Gov.-elect Walz holds listening tour stops in Red Lake, Bemidji
RED LAKE -- Nearly 90 percent of Red Lake residents voted for Tim Walz in November.
“Higher than my neighborhood,” the governor-elect said.
“Even Vladimir Putin doesn’t get that much,” joked Dan King, president of Red Lake Nation College.
Walz headed to the tribal college Sunday morning on a statewide listening tour designed to touch base with Minnesotans before he and Lt. Gov.-elect Peggy Flanagan, a White Earth Nation member who’ll soon be the first American Indian to hold that office, are sworn in next month. He held a second question-and-answer session in Bemidji -- where his margin of victory was much narrower -- Sunday afternoon. Both covered similar ground, and Walz said the rooms of people he’s spoken to on the tour looked different but shared core values.

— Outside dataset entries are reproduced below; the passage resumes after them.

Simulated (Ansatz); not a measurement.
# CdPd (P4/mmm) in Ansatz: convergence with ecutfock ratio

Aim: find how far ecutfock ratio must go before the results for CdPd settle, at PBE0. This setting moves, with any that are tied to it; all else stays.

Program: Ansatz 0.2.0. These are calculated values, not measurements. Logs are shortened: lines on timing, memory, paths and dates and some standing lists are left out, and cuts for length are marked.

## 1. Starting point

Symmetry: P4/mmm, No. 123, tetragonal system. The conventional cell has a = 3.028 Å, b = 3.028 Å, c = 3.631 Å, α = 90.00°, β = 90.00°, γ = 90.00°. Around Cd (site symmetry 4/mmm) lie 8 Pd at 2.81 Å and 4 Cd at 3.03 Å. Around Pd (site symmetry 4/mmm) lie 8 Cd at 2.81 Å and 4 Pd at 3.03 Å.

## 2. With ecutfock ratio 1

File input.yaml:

“Not all the issues are the same. When you hear me say ‘One Minnesota,’ that doesn’t mean we’re all the same. It doesn’t mean we’re all homogenous,” Walz told the Sanford Center crowd. “What it means is that we find a way to work across differences to find common goals to solve problems.”
In Red Lake, the soon-to-be governor said treaty rights and tribal sovereignty are the law of the land. Leaders there presented him with a medallion typically given to tribal school graduates.
Walz told attendees that he wants Minnesota to be known as “the education state,” and characterized its longstanding achievement gaps as a moral failing and a competitive disadvantage.
“Seventy percent of our demographic change and workforce over the next 25 years comes from communities of color,” he said. “We will be left behind in the global economy, we will be left behind in quality of life, if we don’t ensure that we have the best qualified, educated workforce, and a bulk of that is coming from our indigenous and our communities of color.”
Walz, who described budgets as financial and moral documents, positioned education spending as a sort-of alternative to prison spending and told both audiences that the state needs to decriminalize mental health and addiction issues. He also said marijuana prohibition doesn’t work.
And he said he wouldn’t shy away from controversial issues such as mining and pipeline construction.
“If the science is there, if the environmental impact statements are there, if the permitting process is there, and we have protections in place, then you go forward with these economic activities,” Walz said to scattered applause from the Bemidji crowd. “I think the concern and where we go wrong many times is, is we don’t have these discussions on the front end.”
In both communities, Walz emphasized the value of local government control to solve broader social and economic issues, and of collecting public input to guide his administration.
“This is the beginning of a long conversation,” he said.
Walz and his staffers’ last stop on Sunday was in Hibbing. Flanagan held question-and-answer sessions of her own on Sunday in St. Cloud and Foley.
Both are set to be sworn in next month in St. Paul, and Walz said they’ll submit a state budget proposal in February.